By Al Ewing, Adam Gorham & Michael Garland
Two weeks ago, Marvel relaunched Guardians of the Galaxy with an All-New title to coincide with the team’s return to cinemas. Last week, it was team member Rocket Raccoon’s turn as he took the next step in his journey from that “black hole somewhere in Sirius Major.” Rocket’s evolution as a character has been a fascinating one from his unassuming debut in an incomplete science-fiction serial to a brilliant solo limited-series, followed by two decades of obscurity until gaining a prominent place on the post-Annihilation Guardians of the Galaxy. With the imminent arrival of the first Guardians movie, Marvel gave Rocket another shot a solo series, which, give or take the standard marketing driven relaunching, Rocket has steadily maintained over the past three years. For most of this time, his exploits were delightfully scripted by Skottie Young. The post-Young issues have ranged from charming (Nick Kocher’s) to meh (Matthew Rosenberg’s). Last week Al Ewing assumed scripting duties, immediately breathing fresh air into the title once again.
In the back matter, Ewing summarizes his pitch for the series as “heists in space,” and, indeed, a strong element of crime fiction is present from the beginning. Many of the familiar boxes are checked off: opening dialogue about the job having gone south, flashback to protagonist morosely drinking in a bar where a lovely dame suddenly appears out of the past. An easy score, broken heart and assembling a team round out the narrative’s plot points. Despite all these elements, Ewing’s writing never feels cliché; as is often the case with genre, the creativity comes in the execution. Ewing, perhaps paradoxically, uses the conventions of crime fiction to soften Rocket’s character (one of the faults of Rosenberg’s run was leaning too heavily on Rocket’s surliness). Sitting in the bar, Rocket is stunned to be greeted by his old flame Otta Spice, an otter like creature who had guided Rocket through his first criminal exploits. Together they lived the high life while abiding by their own code of honor until, Otta broke it, snitching to the Kree to save her own tail. The scenes of Rocket reliving these memories is expertly done. Much credit for this goes to Adam Gorham’s art. Gorham’s emotive facial expressions strike the right balance between coy and affecting.

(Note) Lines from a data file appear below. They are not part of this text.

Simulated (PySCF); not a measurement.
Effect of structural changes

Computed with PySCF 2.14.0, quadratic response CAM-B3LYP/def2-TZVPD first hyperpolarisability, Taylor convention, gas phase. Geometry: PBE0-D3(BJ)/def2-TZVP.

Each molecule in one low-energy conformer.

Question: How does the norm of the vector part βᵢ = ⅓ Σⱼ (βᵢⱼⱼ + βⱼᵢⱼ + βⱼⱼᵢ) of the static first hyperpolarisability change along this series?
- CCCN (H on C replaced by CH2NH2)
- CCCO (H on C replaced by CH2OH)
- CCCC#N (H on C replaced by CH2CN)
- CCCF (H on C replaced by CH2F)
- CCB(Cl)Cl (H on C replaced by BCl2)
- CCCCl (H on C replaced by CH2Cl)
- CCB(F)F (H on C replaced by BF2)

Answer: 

Another nice touch with the Otta character is how it alludes back to Rocket Raccoon’s past. In his 80s limited series, Rocket was in love with Lylla, a creature with a similar appearance to Otta. Rocket’s time on Halfworld has not been well-served by his various adventures post-Annihilation; in fact, too many authors write the character as if that series never existed, or worse, ret-con all the charm out of it. In the back matter, Ewing speaks of wanting to evoke the Bill Mantlo/Mike Mignola tale in the new series and the early indications are that he has found a good way in which to approach it. His Rocket has many of the rough edges familiar from his more recent stories, while also hinting at the idealistic underbelly that was once his driving force. (As Ewing observes, too many readers forget that Rocket was once a cop himself). His chronology for Rocket and Otta’s relationship also neatly fills in a blank in the character’s backstory, explaining how Rocket ended up in that Kree jail cell from which he was recruited to join Peter Quill’s band of misfits to take down Ultron in Annihilation: Conquest.
The mood of Ewing’s script is expertly conveyed by Adam Gorham’s art. Gorham has experience with crime fiction, having provided art for Ed Brisson’s Image title Violent. Gorham also embraces the narrative tropes of crime fiction, dressing Rocket in a suit which is simultaneously dapper and drab. Gorham’s most striking pictorial choice regards the layouts where images are contrasted with blocks of text. (Sean Phillips’ work for Kill or Be Killed goes unremarked upon in the back matter, though, it is hard to imagine that there is not a bit of affectionate satire at play here). More important than Gorham’s sources is the fact that he fills the pages with lively, imaginative images. The action sequences have a fluid movement, while, as mentioned above, the character beats have an expressive quality. While crime fiction is a key component of Rocket, Gorham plays up its science-fiction aspects as well. His art is full of delightfully strange sights including some quite personable security cameras. Michael Garland’s vivid coloring strengthens the art. Garland’s shifting tones, dark neon for the bar/bright hues for rose-tinted flashbacks, skillfully build the ambiance of the story.
All in all, this is an enjoyable debut installment for Rocket’s new series. By tweaking the familiar and giving Rocket a new band of companions (hopefully they stick around long enough to develop their potential), Ewing and Gorham have found some new seasonings to enliven Rocket’s adventures.